The government has approved a revised budget for fiscal year 2025-26, setting the inflation target at 7 percent and GDP growth at 5 percent, reflecting a cautious economic outlook amid domestic and global challenges.

The approval came Wednesday at the weekly Council of Advisers meeting at the Chief Adviser’s Office (CAO) in Dhaka, with Chief Adviser Prof Muhammad Yunus presiding. The revised budget will take effect from 1 February, Chief Adviser’s Press Secretary Shafiqul Alam told reporters at the Foreign Service Academy.

Shafiqul Alam said the government remains optimistic about meeting the revised inflation target, noting food inflation has fallen from nearly 14 percent at the end of last year to around 7 percent. “With increased vegetable production and supply during the winter season, we hope inflation will decline further,” he added.

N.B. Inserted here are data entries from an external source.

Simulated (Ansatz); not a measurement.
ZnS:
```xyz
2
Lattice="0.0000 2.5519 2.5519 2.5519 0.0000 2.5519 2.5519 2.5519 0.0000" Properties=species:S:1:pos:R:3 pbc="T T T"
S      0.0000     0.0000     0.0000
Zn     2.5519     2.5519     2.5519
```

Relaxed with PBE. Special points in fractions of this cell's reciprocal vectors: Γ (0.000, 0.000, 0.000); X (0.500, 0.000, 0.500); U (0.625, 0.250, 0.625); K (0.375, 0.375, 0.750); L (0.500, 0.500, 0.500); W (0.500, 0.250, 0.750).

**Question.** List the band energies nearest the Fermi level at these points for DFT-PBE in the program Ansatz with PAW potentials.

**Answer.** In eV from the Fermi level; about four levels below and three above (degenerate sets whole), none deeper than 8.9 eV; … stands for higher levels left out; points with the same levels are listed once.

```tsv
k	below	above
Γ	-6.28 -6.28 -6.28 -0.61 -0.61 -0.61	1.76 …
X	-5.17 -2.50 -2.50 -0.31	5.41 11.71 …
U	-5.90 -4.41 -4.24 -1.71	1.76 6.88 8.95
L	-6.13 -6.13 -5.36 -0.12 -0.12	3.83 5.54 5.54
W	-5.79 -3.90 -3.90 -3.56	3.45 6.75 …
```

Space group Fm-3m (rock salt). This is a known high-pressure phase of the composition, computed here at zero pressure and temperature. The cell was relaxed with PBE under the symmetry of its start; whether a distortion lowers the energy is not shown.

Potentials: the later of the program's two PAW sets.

Overall inflation is expected to settle at 7 percent by year-end. GDP growth has been revised down to 5 percent to reflect economic realities. Revenue collection has improved, with growth in July-October rising from 24.1 percent last year to 26.4 percent this year. The total revenue target has been revised upward by Tk24,000 crore-from Tk564,000 crore to Tk588,000 crore. Of this, Tk503,000 crore will come from the NBR, Tk65,000 crore from non-tax revenue, and Tk20,000 crore from non-NBR sources.
Total government expenditure is set at Tk788,000 crore, down from Tk790,000 crore, mainly due to cuts in development allocations.
The Annual Development Programme (ADP) has been revised to Tk200,000 crore, or 3.3 percent of GDP, compared with Tk230,000 crore (3.7 percent of GDP) in the original budget. Of this, Tk72,000 crore will be financed from foreign sources and Tk128,000 crore from domestic sources. Other expenditures remain at Tk588,000 crore.
The total budget deficit is fixed at Tk200,000 crore (3.3 percent of GDP), to be financed by Tk63,000 crore in external borrowing and Tk137,000 crore from domestic sources. The government expects the revised framework to ensure fiscal discipline, essential spending, and economic stability in the months ahead.